Iron ore price closing in on $60
The price of iron ore built on recent gains on Thursday as hopes for a revival of Chinese infrastructure spending boosted commodity markets and the outlook for the sector.
The benchmark 62% Fe import price including freight and insurance at the Chinese port of Tianjin added 2.8% to $58.50 a tonne, a fresh 10-week high according to data provided by The SteelIndex. Iron ore is now trading 30% above record lows for the spot market hit July 8, but remains nearly 18% year to date.
Metal Bulletin's benchmark 62%-index at the ports of Qingdao-Rizhao-Lianyungang in China gained $0.83 to just over $59 while lower grade 58% fines climbed 1.4% to $51.78.

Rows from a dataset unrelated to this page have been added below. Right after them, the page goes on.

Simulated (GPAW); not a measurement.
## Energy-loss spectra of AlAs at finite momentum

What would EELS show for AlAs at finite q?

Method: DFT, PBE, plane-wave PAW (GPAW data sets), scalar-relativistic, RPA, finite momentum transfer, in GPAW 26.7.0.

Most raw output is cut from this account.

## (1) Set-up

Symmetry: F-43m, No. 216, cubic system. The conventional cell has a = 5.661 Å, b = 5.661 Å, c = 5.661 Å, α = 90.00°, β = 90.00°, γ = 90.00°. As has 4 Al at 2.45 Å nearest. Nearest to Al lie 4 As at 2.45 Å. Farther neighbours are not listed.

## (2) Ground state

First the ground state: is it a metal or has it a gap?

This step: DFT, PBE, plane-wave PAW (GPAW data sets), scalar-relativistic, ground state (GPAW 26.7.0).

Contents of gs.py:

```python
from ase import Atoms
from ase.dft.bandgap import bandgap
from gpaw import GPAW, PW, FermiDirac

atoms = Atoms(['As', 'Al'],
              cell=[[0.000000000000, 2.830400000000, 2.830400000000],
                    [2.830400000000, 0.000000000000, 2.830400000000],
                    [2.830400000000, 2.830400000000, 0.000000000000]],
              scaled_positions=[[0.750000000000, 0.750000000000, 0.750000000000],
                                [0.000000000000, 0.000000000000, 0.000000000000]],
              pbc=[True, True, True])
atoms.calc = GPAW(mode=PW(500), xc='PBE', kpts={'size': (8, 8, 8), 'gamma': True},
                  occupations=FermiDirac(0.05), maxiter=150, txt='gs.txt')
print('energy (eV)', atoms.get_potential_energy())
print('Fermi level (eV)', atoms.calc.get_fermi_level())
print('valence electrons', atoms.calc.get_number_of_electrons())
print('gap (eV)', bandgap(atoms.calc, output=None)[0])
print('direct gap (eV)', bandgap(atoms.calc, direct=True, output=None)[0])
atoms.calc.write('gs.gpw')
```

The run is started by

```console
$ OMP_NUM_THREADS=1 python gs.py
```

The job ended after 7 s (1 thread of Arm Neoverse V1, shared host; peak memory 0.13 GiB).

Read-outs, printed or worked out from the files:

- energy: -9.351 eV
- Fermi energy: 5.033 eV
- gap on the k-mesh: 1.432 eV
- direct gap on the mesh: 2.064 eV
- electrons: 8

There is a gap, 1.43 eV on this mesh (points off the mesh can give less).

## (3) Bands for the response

On futures markets the steelmaking raw material enjoyed another strong trading day with the most active January-delivery contract on the Dalian exchange adding 3.1% to $64.30 a tonne following yesterday's 4% uptick. In Singapore December futures made another 2% jump.
The latest rally was sparked by by comments from China's finance ministry this week saying it would make the appropriate policy changes, boost infrastructure spending and speed up reform of its tax system to boost flagging economic growth.
After a 14% decline in Chinese imports in August to 74.12 million year to date imports of 613 million tonnes are tracking just below 2014's record-breaking levels according to customs data released last weekend.
However the static trade data comes against the backdrop of a steady decline in stockpiles at the country's major ports. Inventories are now down to late 2013 levels falling to 80.1 million tonnes this week. That's down from a peak above 110 million tonnes hit a year ago 2014.